Παραθέτω την κριτική που δημοσιεύτηκε στην εφημερίδα USA TODAY εξ αφορμής της προβολής του 5ου κύκλου της σειράς.
By Robert Bianco, USA TODAY
Will more people finally show up now that we're down to The Wire?
You'd like to think so. Entering its fifth and final season, David Simon's sprawling epic of urban decay is as good as this startlingly brilliant show has ever been — and it has always been among TV's best. Yet when it comes to ratings and Emmys, The Wire has also always been on the outside looking in.

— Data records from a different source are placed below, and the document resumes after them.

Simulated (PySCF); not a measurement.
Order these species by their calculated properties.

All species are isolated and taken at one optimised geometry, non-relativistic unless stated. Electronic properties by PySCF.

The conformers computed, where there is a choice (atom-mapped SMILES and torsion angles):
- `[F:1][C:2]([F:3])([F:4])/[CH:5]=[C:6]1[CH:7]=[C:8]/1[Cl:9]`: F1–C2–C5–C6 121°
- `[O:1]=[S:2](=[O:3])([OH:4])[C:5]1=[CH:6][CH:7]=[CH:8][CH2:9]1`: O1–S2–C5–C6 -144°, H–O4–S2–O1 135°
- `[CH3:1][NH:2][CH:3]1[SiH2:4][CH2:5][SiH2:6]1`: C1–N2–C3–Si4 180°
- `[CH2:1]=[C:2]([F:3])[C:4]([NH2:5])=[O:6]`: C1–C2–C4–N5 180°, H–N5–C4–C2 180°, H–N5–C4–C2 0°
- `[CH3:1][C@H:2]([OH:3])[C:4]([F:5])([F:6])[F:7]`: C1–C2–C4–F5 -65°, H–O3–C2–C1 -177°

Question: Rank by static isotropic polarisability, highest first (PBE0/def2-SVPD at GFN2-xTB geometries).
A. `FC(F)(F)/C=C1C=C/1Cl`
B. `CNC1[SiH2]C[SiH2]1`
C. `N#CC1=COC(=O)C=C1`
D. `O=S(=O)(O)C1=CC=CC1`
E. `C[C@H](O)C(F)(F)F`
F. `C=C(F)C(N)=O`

In some ways, The Wire's failure to break through is puzzling. Its actors are uniformly superb, and its verisimilitude — its feel for the details and nuances of urban life — is unparalleled. As for the oft-heard complaint that it's "difficult," the show's plotlines are no more tangled than those on 24 and Lost and the characters are no less sympathetic than those on The Sopranos. Pay just a moderate amount of attention Sunday and you'll have no trouble following the show, even if you've never seen it before.
Yet there is one barrier to mass appeal The Wire shares with much of great art: It confronts us rather than comforts us. Simon and his staff of writers tackle some of our most intractable problems: the drug war; the economic struggles of the lower and working classes; the corruption and inefficiency of local government; the collapse of our inner-city schools. And these complex social problems are not simply background color for a crime-show mystery; they're front and center, with no easy solutions or weekly resolutions. The Wire is intense in a medium that depends upon the casual; dense in a culture that increasingly leans toward the superficial.
This year, the problem prism through which the stories are viewed is the failure of the news media to live up to their social responsibilities, represented by a fictionalized version of Simon's former employer, The (Baltimore) Sun. The setting allows Simon to ridicule the ineptitude that marks much of modern journalism while using the paper's journalists to address and summarize Baltimore's problems.
At the root of those problems this season is money: too little for the police, schools and investigative reporting; too much for drug dealers, politicians and make-work projects. Losing his major crime unit to budget cuts, Detective Jimmy McNulty (Dominic West) invents a plan to refocus resources on crime, one that links him to an ambitious young reporter looking for a story that can "go national."
With each passing year, The Wire's air of exhaustion and resignation has deepened. Yet the show is not without hope or heroes, joined this season by an old-school editor (Homicide's Clark Johnson). There's humanity in its victims and dark humor in the goal-oriented drive of its villains.
With or without a strike, this is a show to treasure. Don't let it leave without you.
(Εξ αφορμής του 4ου κύκλου):
Brilliant, scathing, sprawling, The Wire has turned our indifference to urban decay into a TV achievement of the highest order.